If you’re interested, I’d be happy to share my slides and script! Feel free to email me to ask. You can always find my contact information at my faculty bio page for my job at Occidental College.

Here’s the official title and 350-word abstract for my talk, which I’m planning to write up as a chapter in my second book.

“Corpus of Chaos: Headbanging to Conventional Form Cues in Meshuggah’s Unconventional Songs”
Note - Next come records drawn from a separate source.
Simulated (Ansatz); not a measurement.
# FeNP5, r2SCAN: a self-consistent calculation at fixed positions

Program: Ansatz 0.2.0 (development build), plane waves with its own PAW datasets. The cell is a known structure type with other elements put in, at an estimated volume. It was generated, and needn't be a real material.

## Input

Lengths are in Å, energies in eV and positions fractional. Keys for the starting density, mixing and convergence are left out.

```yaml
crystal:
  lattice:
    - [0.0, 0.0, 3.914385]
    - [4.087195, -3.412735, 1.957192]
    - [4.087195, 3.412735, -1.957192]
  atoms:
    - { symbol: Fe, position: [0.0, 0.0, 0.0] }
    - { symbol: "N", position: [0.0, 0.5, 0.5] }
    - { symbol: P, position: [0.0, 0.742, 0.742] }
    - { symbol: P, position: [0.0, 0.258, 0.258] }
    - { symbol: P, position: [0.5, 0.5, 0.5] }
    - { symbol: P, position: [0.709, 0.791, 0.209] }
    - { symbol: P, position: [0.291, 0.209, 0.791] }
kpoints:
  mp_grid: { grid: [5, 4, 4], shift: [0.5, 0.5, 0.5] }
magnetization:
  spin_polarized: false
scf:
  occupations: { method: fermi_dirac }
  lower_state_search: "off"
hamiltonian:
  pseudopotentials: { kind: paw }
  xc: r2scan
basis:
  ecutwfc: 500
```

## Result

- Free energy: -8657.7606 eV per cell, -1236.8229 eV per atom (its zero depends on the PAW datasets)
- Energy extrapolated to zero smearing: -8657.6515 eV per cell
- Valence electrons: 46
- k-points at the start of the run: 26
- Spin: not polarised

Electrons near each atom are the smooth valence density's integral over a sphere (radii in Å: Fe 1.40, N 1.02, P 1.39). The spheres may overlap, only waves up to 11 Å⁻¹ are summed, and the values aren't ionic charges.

Meshuggah’s extreme metal songs often have disorienting forms, which eschew conventional verse-chorus teleology (Nobile 2022), instead staging a progression of static sections, creating seemingly intractable expanses of time. And yet, their audiences all seem to know when to start moshing, and when their song forms are written down, their proportions often strongly resemble metal’s normative song form, compound AABA (Hudson 2021). How is it that song form which look so conventional on paper can feel so disorienting in listening?

To answer this question, I build on theories of metal drumming and song form—which often foreground affordances for physical participation. Traditional theories of pop song form focus on section types determined by lyrics (“verse,” “chorus,” etc.) but metal fans experience also experience form implicitly through embodied feeling and active motion, such as headbanging and moshing. Metal’s riff-based version of compound AABA structures this participatory listening by offering fans both specific formal cues, especially drum patterns (Kozak 2021; Garza 2021; Hudson 2022), and familiar patterns of song form that organize physical engagement, especially buildup intros, verse-chorus “energy cycles” (Pillsbury 2006), transforming or transporting bridges (Hudson 2023), half-time breakdowns (Gamble 2019), and vamps. In this way metal song forms create ritual spaces for heaviness, by implicitly choreographing participatory dance to create shared moments of physical impact (Hudson 2026, Chapter 9).

I use this conventional framework to analyze Meshuggah’s unconventional song forms, showing how they retain some familiar cues and patterns while also departing from these norms. Several of Meshuggah’s most well-known songs follow a pattern of two verse cycles followed by a bridge, with a guitar solo occurring roughly two-thirds of the way through the song’s duration—just like compound AABA (Example 1). However, most of Meshuggah’s songs do not have the conventional teleology of a quieter verse leading up to a louder chorus; instead they alternate, without a sense of directionality or hierarchy, between verses and what I call “pseudo-choruses.” I show how even Meshuggah’s most experimental songs often retain some conventional formal cues (especially drum pattern shifts and guitar solos) which guide listeners’ participatory movement, shaping shared experiences of heaviness.